Brainstorming possible causes of Ethernet link loss

shawn

Well-known member
I’m looking for some thoughts because I’m stuck on how to even debug this. I can’t reproduce it, but a customer sees this from time to time.

So I have a project where everything runs fine over a network. It’s a lighting controller that receives lots of sACN UDP packets. Once in a while, the Ethernet activity just stops. That is, until the ribbon cable attached to the Teensy 4.1 is unplugged and re-plugged. Unplugging and re-plugging the Ethernet cable doesn’t seem to help, just unplugging and re-plugging the ribbon cable.

Based on some minimal debugging, I’ve confirmed that the system thinks that there’s no link. When the ribbon cable is reseated, the system regains the link. The strange part is reseating the Ethernet cable does not restore the link.

I’m trying to brainstorm possible reasons, and I would love others’ thoughts. Here’s what I have so far:
1. EMF
2. The switch/router drops the link (I’ve asked for logs, but I haven’t gotten them yet)
3. My Teensy 4.1 driver (inside QNEthernet)
 
Last edited:
@PaulStoffregen might know what the ribbon cable re-plug might do to the PHY chip?

Isn't there an enable pin to the chip? Can that be toggled off on to maybe trigger the same behavior/reset?

Is this happening on more than one device?
 
It’s happening on many devices. I’m going to check my link-related driver code and investigate the schematics.

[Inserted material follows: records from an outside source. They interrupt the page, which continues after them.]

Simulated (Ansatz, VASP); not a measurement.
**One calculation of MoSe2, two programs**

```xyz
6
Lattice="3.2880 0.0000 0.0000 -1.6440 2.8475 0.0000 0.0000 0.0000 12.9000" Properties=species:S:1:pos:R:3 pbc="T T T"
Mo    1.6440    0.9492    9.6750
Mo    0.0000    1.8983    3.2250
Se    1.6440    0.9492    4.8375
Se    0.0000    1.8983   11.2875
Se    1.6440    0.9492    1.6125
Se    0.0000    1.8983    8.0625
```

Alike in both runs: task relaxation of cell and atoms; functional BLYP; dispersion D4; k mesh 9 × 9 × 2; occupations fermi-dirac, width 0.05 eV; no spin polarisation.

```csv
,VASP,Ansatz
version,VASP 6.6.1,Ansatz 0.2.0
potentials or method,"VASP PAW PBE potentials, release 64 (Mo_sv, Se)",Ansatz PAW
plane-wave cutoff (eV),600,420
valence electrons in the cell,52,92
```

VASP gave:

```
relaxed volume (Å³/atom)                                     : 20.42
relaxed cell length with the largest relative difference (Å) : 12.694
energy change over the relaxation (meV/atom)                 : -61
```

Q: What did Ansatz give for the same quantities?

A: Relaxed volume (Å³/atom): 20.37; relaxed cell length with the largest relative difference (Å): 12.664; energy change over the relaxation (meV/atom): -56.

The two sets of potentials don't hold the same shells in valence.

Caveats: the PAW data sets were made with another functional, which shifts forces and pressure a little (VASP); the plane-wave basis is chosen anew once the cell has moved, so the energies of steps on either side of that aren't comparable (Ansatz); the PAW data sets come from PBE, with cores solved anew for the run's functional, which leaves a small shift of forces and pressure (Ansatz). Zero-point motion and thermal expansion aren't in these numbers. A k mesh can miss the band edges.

Is it possible that EMF can be a cause of something like this, say with power supplies that are known to have bad radiating noise? With the particular power supply I'm thinking of (I don't have the model number just now Lumipro P-200S-24-ETL), just bringing it near 3-wire LEDs makes them fail and appear to cause data to be skipped to the next pixel.
 
Last edited:
Looking at this circuit, the Teensy Ethernet kit connects the Teensy ground to the Ethernet cable. That seems to me to be vulnerable to EMC … not familiar enough with good Ethernet practice to know if that’s standard or not. I always thought it was isolated by the magnetics up to however many kV they were specced to…
 
I'll add some more info about the hardware: Teensy 4.1, Ethernet Kit (PJRC version), double-high pins into an OctoWS2811, likely unshielded Ethernet cable for both the LED outputs and the network connection.
 
If I were to build up a couple alternate adapters with different capacitors, would you be able to give them a try in these problematic applications?
 
The magjacks used with the Ethernet module have a 1000pf capacitor as well as a 75 ohm resistor in series between the cable ground and the Teensy ground. This includes both the Cetus J1B1211 and the Link-PP JPJ4012AHNL. Paul's example schematic doesn't show that cap for some reason.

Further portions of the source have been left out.